This is assuming the probability of consciousness doesn't dominate. There may also be scale efficiencies, since the brains need containers and to be connected to things (even digitally?) or there may be some other overhead.

So, I don't think it would be too surprising to find the optimal average in the marginally good range.

I think it's useful to have a thought experiment to refer to other than Omelas to capture the intuition of "a perfect, arbitrarily large utopia is better than a world with arbitrarily many miserable lives supposedly counterbalanced by sufficiently many good lives." Because:

  • The "arbitrarily many" quantifiers show just how extreme this can get, and indeed the sort of axiology that endorses the VRC is committed to judging the VRC as better the more you multiply the scale, which seems backwards to my intuitions.
  • The first option is a utopia, whereas the Omelas story doesn't say that there's some other civilization that is smaller yet still awesome and has no suffering.
  • Omelas as such is confounded by deontological intuitions, and the alternative postulated in the story is "walking away," not preventing the existence of such a world in the first place. I've frequently found that people get hung up on the counterproductiveness of walking away, which is true, but irrelevant to the axiological point I want to make. The VRC is purely axiological, so more effective at conveying this.

So while I agree that aggregation is an important part of the VRC, I also disagree that the "nickel and diming" is at the heart of this. To my intuitions, the VRC is still horrible and borderline unacceptable if we replace the just-barely-worth-living lives with lives that have sufficiently intense happiness, intense enough to cross any positive lexical threshold you want to stipulate. In fact, muzak and potatoes lives as Parfit originally formulated them (i.e., with no suffering) seem much better than lots of lives with both lexically negative and lexically "positive" experiences. I'll eagerly accept Parfit's version of the RC. (If you want to say this is contrary to common sense intuitions, that's fine, since I don't put much stock in common sense when it comes to ethics; there seem to be myriad forces pushing our default intuitions in directions that make evolutionary sense but are disturbing to me upon reflection.)

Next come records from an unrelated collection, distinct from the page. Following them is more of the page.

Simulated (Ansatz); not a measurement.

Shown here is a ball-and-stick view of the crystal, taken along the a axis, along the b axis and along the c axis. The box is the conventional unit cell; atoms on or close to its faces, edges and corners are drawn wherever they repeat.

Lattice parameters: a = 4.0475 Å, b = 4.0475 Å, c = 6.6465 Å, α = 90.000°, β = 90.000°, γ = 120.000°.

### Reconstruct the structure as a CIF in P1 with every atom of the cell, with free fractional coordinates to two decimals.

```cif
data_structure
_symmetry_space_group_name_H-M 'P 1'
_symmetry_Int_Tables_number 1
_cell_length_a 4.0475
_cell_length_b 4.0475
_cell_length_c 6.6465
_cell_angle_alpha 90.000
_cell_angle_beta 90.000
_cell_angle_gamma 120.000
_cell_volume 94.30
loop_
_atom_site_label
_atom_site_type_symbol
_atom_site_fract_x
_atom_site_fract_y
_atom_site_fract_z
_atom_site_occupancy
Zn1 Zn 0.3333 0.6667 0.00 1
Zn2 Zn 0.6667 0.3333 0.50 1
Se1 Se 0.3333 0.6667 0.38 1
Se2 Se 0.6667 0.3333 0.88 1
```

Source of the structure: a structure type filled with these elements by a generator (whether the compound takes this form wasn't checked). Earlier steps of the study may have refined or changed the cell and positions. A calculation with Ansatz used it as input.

[edited for some clarifications]

I thought the Mere Addition Paradox and the Repugnant Conclusion were the same thing?

Either way, I do think it's useful to distinguish two versions as you have, since the main reason I find the RC counterintuitive is already explained by my intuitions about the Mere Addition Paradox, and the RC brings in additional considerations about number vs average value, which are irrelevant to me.

Yeah, I guess some people use the names interchangeably. I agree that it can be useful to look at them separately, which was done in Fehige (1998). Their difference is also described in the following way (on Wikipedia):

[Parfit] claims that on the face of it, it may not be absurd to think that B is better than A. Suppose, then, that B is in fact better than A ... . It follows that this revised intuition must hold in subsequent iterations of the original steps. For example, the next iteration would add even more people to B+, and then take the average of the total happiness, resulting in C-. If these steps are repeated over and over, the eventual result will be Z, a massive population with the minimum level of average happiness; this would be a population in which every member is leading a life barely worth living. Parfit claims that it is Z that is the repugnant conclusion.

I'm curious about your takes on the value-inverted versions of the repugnant and very-repugnant conclusions. It's easy to "make sense" of a preference (e.g. for positive experiences) by deciding not to care about it after all, but doing that doesn't actually resolve the weirdness in our feelings about aggregation.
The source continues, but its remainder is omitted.